Monday, August 3, 2020

In the Grim Darkness of the Future There is a Lot of Roleplaying

The Lads and I play a lot of RPGs and we like to toss in side games in new, unusual, etc. systems to mix things up. At Christmastime my father-in-law picked up a set of books at a FLGS/used book store and we ended up with FFG's D% system Warhammer 40K core books and a few splats. Nice guy, my father-in-law.
  Sam started running Dark Heresy and immediately enjoyed the 'beer & pretzels' feel of the game and system. The setting is so loveably over the top, the mechanics that perfect combination os 'dead simple idea' combined with '40,000 weird options to complicate things', and the bodycount so freakin' high that all I could think of was playing a Call of Cthulhu setting with Paranoia rules. I adored the Void-born psyker with an hysterical paranoia about open doors and such deep hypno-conditioning that under stress he is forced to recite the Litany of Pressure Sealing Bulkheads I started with so much I almost felt bad when he finally rolled Perils and blew up, taking a room full of cultists with him. But I did laugh.
  After a few games of Dark Heresy Sam tossed in Black Crusade. If you ever wanted to play a villain so cartoonishly eeeee-viiiiil that a mocking laugh while he twirls his mustache is restrained, play Black Crusade: it does to Chaos Space Marines what Mel Brooks does to Nazis. 
  After about 7games over 5 months I decided to throw my hat in the ring and broke out Only War (or, as we call it, Purely Cannon Fodder) and run a regiment. Deciding that the Grim Derpness has been causing a lot of chuckles I made a Penal Battalion that has everything going for it you'd think: Light Infantry, perpetually understrength, and green. Really embracing the setting the lads made a bunch of gonzo characters with Promethium Bill, the religious fanatic who volunteered for the regiment in hopes of using his personally-purchashed flamer on heretics, pretty indicative of the level of seriousness.
  After just 2 sessions Jack has us rolling up guys for Rogue Trader because we figure that the 4th-5th characters in each setting will be part of a massive crossover fairly soon.

  

Sunday, August 2, 2020

Dungeons and Dragons is the Best at What it Does

   The Fun Lads Four and I are prepping for what we call "The Season" - in late Summer and early Autumn we tend to play a lot of RPGs. We're also talking about the various systems we're using: AD&D 1e and 2e; HERO; 5e; Pathfinder; the various D% system books from FFG's Warhammer 40K line; and we are all knee deep in WEG's D6 Star Wars.
The second weekend of August in 1990 a friend from a gaming group introduced me to a brilliant, beautiful woman. On our first "real" date we played WEG's Star Wars. Next weekend our sons are hosting a WEG Star Wars game to celebrate 30 years of being in love.
We started discussing how D6 is an excellent universal system and it has a cinematic feel, making it perfect for recreating movie worlds (which makes sense as the D6 system grew out of making the Ghostbusters and Star Wars RPGs) and that HERO, another cinematic universal system, is likewise really good at "imitating" a setting from fiction.
But discussed the limitations of GURPS, HERO, and D6 to do "generic" fantasy smoothly. As Nick said,
  "Sure, you can make a HERO Fantasy setting, but it can't be 'Europeland in general'; it has to be distinct and frankly a little gonzo to really feel right. I think D6 is like that but more."
  And from Jack,
  "And none of them dungeon crawl well. In the end the best system for a good dungeon crawl is still AD&D with a scant handful like Rolemaster, T&T, and, yes, even Palladium right on its heels."
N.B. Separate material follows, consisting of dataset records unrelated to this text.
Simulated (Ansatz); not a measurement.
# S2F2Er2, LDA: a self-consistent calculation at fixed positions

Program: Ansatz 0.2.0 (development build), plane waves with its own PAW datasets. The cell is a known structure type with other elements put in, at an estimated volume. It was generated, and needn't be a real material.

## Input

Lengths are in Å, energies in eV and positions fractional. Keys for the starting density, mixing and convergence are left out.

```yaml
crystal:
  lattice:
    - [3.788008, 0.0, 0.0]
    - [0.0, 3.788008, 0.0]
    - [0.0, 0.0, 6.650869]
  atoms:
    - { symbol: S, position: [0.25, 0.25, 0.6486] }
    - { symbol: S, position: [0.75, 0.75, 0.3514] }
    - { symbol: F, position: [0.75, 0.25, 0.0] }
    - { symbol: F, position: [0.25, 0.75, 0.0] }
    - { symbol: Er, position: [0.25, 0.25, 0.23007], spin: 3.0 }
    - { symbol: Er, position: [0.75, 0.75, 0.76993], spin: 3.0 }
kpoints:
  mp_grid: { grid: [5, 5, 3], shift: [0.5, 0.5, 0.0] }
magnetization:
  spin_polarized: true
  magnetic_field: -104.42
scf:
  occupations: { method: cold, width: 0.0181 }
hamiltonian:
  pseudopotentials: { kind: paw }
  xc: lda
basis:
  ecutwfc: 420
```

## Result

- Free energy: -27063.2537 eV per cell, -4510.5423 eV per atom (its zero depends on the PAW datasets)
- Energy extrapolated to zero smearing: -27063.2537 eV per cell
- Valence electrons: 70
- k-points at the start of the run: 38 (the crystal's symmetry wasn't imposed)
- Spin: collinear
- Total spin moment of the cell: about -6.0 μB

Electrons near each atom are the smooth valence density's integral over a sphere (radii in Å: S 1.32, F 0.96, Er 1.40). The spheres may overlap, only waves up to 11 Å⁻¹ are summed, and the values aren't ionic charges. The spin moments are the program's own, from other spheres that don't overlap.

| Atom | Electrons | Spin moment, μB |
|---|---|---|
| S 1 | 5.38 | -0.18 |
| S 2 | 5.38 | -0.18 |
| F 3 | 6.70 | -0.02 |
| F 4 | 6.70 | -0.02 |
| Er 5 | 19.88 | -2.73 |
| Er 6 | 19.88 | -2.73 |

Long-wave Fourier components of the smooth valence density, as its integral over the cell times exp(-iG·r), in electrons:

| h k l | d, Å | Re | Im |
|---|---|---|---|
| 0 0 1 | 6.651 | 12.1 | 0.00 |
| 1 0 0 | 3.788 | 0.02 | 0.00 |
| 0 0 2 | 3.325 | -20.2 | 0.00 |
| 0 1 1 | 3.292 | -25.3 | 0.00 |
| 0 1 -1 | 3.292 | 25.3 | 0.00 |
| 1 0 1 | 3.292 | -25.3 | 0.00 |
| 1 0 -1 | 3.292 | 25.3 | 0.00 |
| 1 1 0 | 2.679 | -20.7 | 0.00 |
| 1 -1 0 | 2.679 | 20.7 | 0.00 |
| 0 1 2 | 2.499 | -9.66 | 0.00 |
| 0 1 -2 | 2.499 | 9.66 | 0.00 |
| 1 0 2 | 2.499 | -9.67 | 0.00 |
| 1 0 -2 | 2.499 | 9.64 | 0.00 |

  Which is why I am writing this - it was my turn to opine. Later I will discuss Rolemaster as an under appreciated universal system.

  HERO is one of my favorite systems of all time because with just a bit of thought you can do anything. Want to be Green Lantern? I know 3 approaches in HERO. Want to duplicate Traveller? HERO can easily do that, too. Want to make a Kojak/Beretta/Starsky & Hutch crossover? Sure! It is amazingly flexible.
GURPS is likewise supremely flexible (and let's face it, we all know GURPS is a HERO clone). D6 is likewise capable of doing about anything and has a few great ways of adapting dice pools to reflect scale (HERO 6e Damage Reduction rules are probably derived from D6's scaling rules).
  But these games share a problem that you also encounter in D&D 3/3.5/5e, Pathfinder, and some others and to a lesser degree in some others - "breaking the system".
What I mean by this take a little lead in, so bear with me. In these you have to make sure that people have reasonable limits on their dice pools/point allocations/feats that are essentially the GM not just laying down guidelines but also vetting every character and adjusting the villains and even campaign to match specific character builds. Here's an example from HERO -  a character I made called Basement Dweller/Shadowman. Without getting into the mechanics his powers allowed him to stay in bed at home while beating up someone on the other side of the world. All strictly RAW, all properly configured, not even a high points guy. But Shadowman forces the GM to specifically make villains, scenarios, etc. just to counter him.
In a oversimplified shorthand, IMO in a system where you need to seriously discuss, limit, inspect, and react to "character builds" a large amount of (for lack of a better term) gameplay occurs away from the table. And I am when I say 'gameplay' I don't mean getting supplies, talking to an innkeeper, etc., I mean 'deciding the outcome of traps and fights and such or forcing the GM to build them for you'.

And there is nothing wrong with this. After all, if I thought this was "bad" why the heck have I been playing HERO for 35 years, right?

  But I think AD&D is best at dungeon crawls because that isn't the case in that system. Here's the contrast:
  1) I have an underground adventure I made for HERO back in 1986 that I have used maybe 12 times. Every time I run it I must adjust it for the specific characters that have been built and brought.
  2) I have a similar thing in my AD&D 1e campaign that I also made in 1986 (same weekend, in fact). I have run it about 10 times and I never need change anything.

  Yes, personal anecdote, but I hope it conveys a bit more of what I mean. To sort of boil it down a bit, here is my core conceit:
To a very real extent AD&D is much more dependent upon what you do during play at the table vs what you do in character design and out-of-play metagaming. This leads to more emotional buy-in and tension during a dungeon crawl. Consequently, AD&D is "better" at dungeoncrawling than other systems.
This is one of the reasons I prefer to not abstract things like ammo, lighting, encumbrance,  and such any more than they already are - those 'precision counts' elements, IMO, add to the emotional buy-in at the table.
  Another illustration. When the Fun Lads Four did their very first dungeoncrawl as a team in years gone by (man kids grow up fast) they got lost underground. They had to keep careful track of every bit of food and water. They limited their use of light sources and carefully tracked every turn of light left. They were getting negatives for hunger and were worried the puddle they drank from got them sick and had only 20 minutes of candle left when they ambushed kobolds and got - a ham! Tension and anxiety followed by rejoicing!
To my mind that immersed them into the game much more than,
  "Roll to see if you have more illumination"
  "A 4; we do."
  "OK, roll to check for supplies"
  "A 13, but Betty has allocated an extra encumbrance zone, so with her +2 we make it."
  etc. ever could.

  In the end this is one of the main reasons I like AD&D so much and still play it.